The instruction is coded using two words, the first word is coded the same way as an add instruction, except the opcode is different. The second word contains the 32-bit immediate.

(a) Show how the DLX pipeline could be modified to implement addbi.



(b) Show the pipeline execution diagram for the following fragment (which includes addbi), running on a pipeline with register bypassing.

lw r2, 10(r8)
addbi r1, r2, r3, #123456 ! r1 = r2 + r3 + 123456 (a 32-bit constant).
sub r1, r5, #456

Problem 2: Branches in a processor implementation generate stalls as indicated below:

Predicted taken, not taken, stall 1 cycle. Predicted taken, taken, stall 2 cycles. Predicted not taken, not taken, stall 0 cycles. Predicted not taken, taken, stall 4 cycles.

Other control-transfer instructions (e.g., jumps) stall 2 cycles. No other instructions generate stall cycles. The system has a pipeline depth a five.
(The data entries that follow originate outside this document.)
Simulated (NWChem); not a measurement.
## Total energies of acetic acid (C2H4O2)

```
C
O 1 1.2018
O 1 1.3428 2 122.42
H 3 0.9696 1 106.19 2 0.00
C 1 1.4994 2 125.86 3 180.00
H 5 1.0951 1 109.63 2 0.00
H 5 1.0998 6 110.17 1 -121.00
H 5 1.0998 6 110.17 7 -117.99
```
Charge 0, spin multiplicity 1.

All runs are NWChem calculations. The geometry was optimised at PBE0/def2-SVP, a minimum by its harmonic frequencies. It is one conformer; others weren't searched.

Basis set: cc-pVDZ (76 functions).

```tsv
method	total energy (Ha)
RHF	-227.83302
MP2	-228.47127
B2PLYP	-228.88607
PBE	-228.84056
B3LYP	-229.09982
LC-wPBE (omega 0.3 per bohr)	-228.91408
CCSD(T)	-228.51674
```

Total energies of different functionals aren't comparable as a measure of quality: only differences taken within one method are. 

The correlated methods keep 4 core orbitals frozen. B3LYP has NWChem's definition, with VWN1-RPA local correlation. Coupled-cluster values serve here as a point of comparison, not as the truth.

Consider a benchmark consisting of 1,000,000 instructions, in which 10% are branches and 5% are other control-transfer instructions. Seventy percent of the branches are taken.

(a) Suppose the hardware is designed based on the predicted outcome of all branches being the same. (That is, either all branches are predicted taken, or all branches are predicted not taken.) Compute the CPI and execution time (in cycles) for each choice, and indicate which prediction choice is better.

(b) Compute the CPI and execution time for the system assuming perfect branch prediction.

(c) Compute the CPI and execution time for a system in which 80% of branches are correctly predicted. The prediction accuracy is the same for taken and non-taken branches.

Problem 3: Consider an ISA which features variable-size integers in which integer operands can vary from 1 bit to 256 bits. Thus an add instruction might specify that a 30-bit quantity is to be added to a two-bit quantity and stored as a 32-bit result. The system has 32 registers.

(a) Assuming all registers can hold the largest size integer, devise an instruction format for threeregister arithmetic instructions using such variable size integers.

(b) Instead of assuming large registers, suppose that there is a fixed amount of register storage which can be divided into a small number of large registers, large number of small registers, or any mixture of sizes no larger than 256 bits. For example, 2048 bits could be addressed as 32 64-bit registers, 2048 1-bit registers, 8 256-bit registers, 4 256-bit registers plus 4 128-bit registers plus 512 1-bit registers, etc. For such a register configuration, devise an instruction format for three-register arithmetic instructions using such variable-size integers.

Problem 4: Answer each question below.

(a) Most ISAs specify 32 or 64 registers. What would be the drawback of an ISA which includes 1,048,576 registers, assuming that the cost of the register storage itself is small?

(b) The lw instruction below increments the address in addition to performing a load. Explain how it might generate a WAW hazard if r2 is written in the EX stage.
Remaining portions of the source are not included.